The Great Bodie (Bill Rosemeyer)

William Rosemeyer still remembers the summers of 1960 and ’61 as the wettest in his life.

The Golf Avenue entrance to the midway.

The Great Bodie’s dunk tank was located in the west end of the Olymic Midway.

It was not because of frequent thunderstorms; indeed, bad weather gave Rosemeyer a break from his work as a dunk tank subject.

Rosemeyer was “Bodie the Clown” on the west end of the Olympic Midway, which was owned by Ronnie and Patty Elwood at the time. Other games on the midway were Bumpy cars, fast-draw Charlie, Fuzzy Wuzzy, the shooting gallery, miniature golf and Fascination.

The Bodie name and clown persona were selected by Ronnie and given to Rosemeyer to develop. His job was to coax a quarter from a passerby, which would get them three baseballs to hurl toward the dunk tank’s activator arm.

“To get their attention I would say ‘The great Bodie is high and dry and looking for a ball player,'” he says. “When I got a crowd, I would pick on people saying things like ‘You must be a biker by the bugs on your teeth.”

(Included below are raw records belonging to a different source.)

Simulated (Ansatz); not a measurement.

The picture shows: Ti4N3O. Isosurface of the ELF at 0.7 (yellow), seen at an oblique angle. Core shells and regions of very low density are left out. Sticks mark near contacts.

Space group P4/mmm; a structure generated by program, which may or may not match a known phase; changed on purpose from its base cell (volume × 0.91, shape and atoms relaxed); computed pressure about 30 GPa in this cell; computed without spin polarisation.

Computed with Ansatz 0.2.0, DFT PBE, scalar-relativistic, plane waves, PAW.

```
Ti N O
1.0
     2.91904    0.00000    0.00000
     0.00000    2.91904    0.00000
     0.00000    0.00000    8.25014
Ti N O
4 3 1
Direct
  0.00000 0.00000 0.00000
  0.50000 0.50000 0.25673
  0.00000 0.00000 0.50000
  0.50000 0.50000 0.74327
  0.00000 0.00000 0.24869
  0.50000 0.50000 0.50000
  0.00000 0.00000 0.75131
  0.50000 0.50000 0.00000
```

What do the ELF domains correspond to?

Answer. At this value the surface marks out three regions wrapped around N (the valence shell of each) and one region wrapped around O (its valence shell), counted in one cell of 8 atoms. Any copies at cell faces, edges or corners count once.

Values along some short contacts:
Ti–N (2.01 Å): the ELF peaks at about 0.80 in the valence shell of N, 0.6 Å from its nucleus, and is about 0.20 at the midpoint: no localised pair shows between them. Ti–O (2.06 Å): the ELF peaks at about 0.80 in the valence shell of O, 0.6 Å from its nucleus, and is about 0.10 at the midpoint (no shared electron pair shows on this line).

Ronnie Elwood hired Rosemeyer for the job because he was a “talkative” teenager, 15 years old at the time. As he recalls, the pay was $5 an hour, “great pay” for that time.

The water in the tank was about 4 1/2 feet deep. Because it was constantly being splashed out from the dunking, it had to be replenished all the time and therefore never got warm.

Rosemeyer worked evenings, 6 to 10 p.m. or whenever the activity on The Strip slowed down. He wore a clown costume with a diving suit under it to stay warm.

He also wore makeup on his face. The makeup was waterproof but he put it over a base of cream so it would be easy to remove at the end of the shift.

The greatest danger Rosemeyer faced from the job was “getting beat up after work.” He played the antagonist and taunted the contestants by distracting them in the middle of the pitch or hurling an insult at them, like “be careful with that limp wrist.”

While in the tank, Brodie was protected from the contestant’s anger. But on the street, he was fair game.

“Well, being a joker and young, and after getting all the makeup off, I could not at times resist going around the front from a different direction and visiting with a few that wanted to kill me,” Rosemeyer recalls. “I would tell them I get him first. Then I’d leave soon after.”

Rosemeyer could count on being dunked several times a night.

“It was rare if the same person did it. It was always a surprise,” he recalls. “I did not stay down long as I always rehashed (the player) big time then.”

His summer job prepared him for future endeavors in the corporate world. He became a sales rep for Hughes Tool Company, a Howard Hughes business. He worked there 10 years while going to college. From 1973 to 1983, he had his own company. Rosemeyer tired retiring in Florida at the age of 36, but it didn’t work out and started a boat rental club, which he ran from 1982 to 2005. He is employed as a director of business development for Silikal America and covers the entire United States.

“I had a blast and it made me a good speaker to this day,” says Rosemeyer, who lives in Florida. “I do presentations to the board of directors for the national company that I work for to this day. I’m now 70 (2105) and work because I love what I do. A lot came from getting the nerve to do that job at that age.”

Rosemeyer has great memories of GOTL and returns when he can.

“I met my wife at the Cove Bar when helping Pete on a Fourth of July weekend in 1967. Our first date was at Eddie’s Grill. We go to Eddie’s every time we come up, for old-time’s sake,” he says.